Speaker or Narrator, and Point of View
A largely unidentified person visiting a vegetable market
Form and Meter
Four free-verse stanzas of unmatched length
Metaphors and Similes
The speaker metaphorically compares the fish to various weapons, including a torpedo and a bullet, and uses similes to compare the fish to weapons including a harpoon. The fish is also compared via metaphor to a seed and via simile to a fir tree. Finally, through metaphor, the fish is compared to a warship.

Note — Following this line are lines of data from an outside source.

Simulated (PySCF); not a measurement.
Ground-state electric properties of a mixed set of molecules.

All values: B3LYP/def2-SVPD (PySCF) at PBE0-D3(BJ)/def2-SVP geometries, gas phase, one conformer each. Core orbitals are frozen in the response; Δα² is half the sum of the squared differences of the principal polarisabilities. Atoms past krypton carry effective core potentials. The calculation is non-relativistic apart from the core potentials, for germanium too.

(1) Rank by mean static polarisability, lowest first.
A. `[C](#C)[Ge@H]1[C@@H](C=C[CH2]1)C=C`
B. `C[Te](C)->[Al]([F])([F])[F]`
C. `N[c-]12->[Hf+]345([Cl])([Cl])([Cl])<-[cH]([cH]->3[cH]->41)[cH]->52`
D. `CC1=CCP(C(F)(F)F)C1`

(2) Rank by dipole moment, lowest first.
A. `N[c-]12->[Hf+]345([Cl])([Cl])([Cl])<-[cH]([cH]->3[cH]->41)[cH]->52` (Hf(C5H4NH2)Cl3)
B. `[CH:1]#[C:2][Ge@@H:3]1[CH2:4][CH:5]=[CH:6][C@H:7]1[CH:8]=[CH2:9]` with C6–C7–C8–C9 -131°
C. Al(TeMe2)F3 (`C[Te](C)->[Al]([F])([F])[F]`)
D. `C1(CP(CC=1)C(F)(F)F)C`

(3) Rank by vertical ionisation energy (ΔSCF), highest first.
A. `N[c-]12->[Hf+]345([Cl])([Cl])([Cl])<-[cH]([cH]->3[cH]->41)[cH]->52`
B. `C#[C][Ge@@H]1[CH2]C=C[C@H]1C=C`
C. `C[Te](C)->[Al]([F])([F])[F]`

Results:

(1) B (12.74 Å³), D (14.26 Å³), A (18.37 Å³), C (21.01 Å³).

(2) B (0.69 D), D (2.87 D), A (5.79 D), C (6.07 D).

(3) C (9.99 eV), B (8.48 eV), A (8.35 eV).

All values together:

Alliteration and Assonance
The poem contains many examples of both, especially alliteration. Assonant “OO” vowels in “only you / lived through / the sea's truth…” evoke depth and slowness. Meanwhile, instances of alliteration include the "S" sounds in the phrase “sappy as a sprung fir /in the green turmoil, /once seed /to sea-quake,” and the "F" sounds in “fins fletched.”
Irony
One of the poem’s primary situational ironies is the fact that the speaker is deeply affected by his interaction with the fish, despite its inevitable one-sidedness. The other is the unexpected way in which the poem ends by concluding that death, for the fish, is not a dearth of experience but in fact a fascinating new realm of experience and knowledge.
Genre
Ode
Setting
A bustling urban food market
Tone
Awed, mournful, admiring, ardent
Protagonist and Antagonist
The tuna and the speaker can both be considered protagonists, while the human practices of consumption that resulted in the tuna's death can be considered the antagonist.
Major Conflict
The poem contains several parallel conflicts: on the one hand, the speaker’s attempt to come to terms with the fish’s life and death, and on the other hand, the fish’s (imagined) fight to stay alive and maintain power in the sea.
Climax
The poem’s climactic moments come in its final lines, when the speaker shifts the metaphorical language around the tuna, comparing it to a man of war and comparing death to the sea.
Foreshadowing
N/A
Understatement
The poem as a whole is tonally hyperbolic and emphatic, avoiding understatement.
Allusions
Through references to various types of weapons, the poem alludes to twentieth-century practices of warfare.
Metonymy and Synecdoche
The phrase “the underwater dark” uses metonymy, naming the property of darkness to refer to the ocean as a whole.
Personification
The poem revolves entirely around the personification of the fish, though it is a complex personification, grappling with the ways in which the fish is unlike a person even while attributing human characteristics to it.
Hyperbole
The speaker hyperbolically describes the tuna’s uniqueness with the repeated phrase “only you.”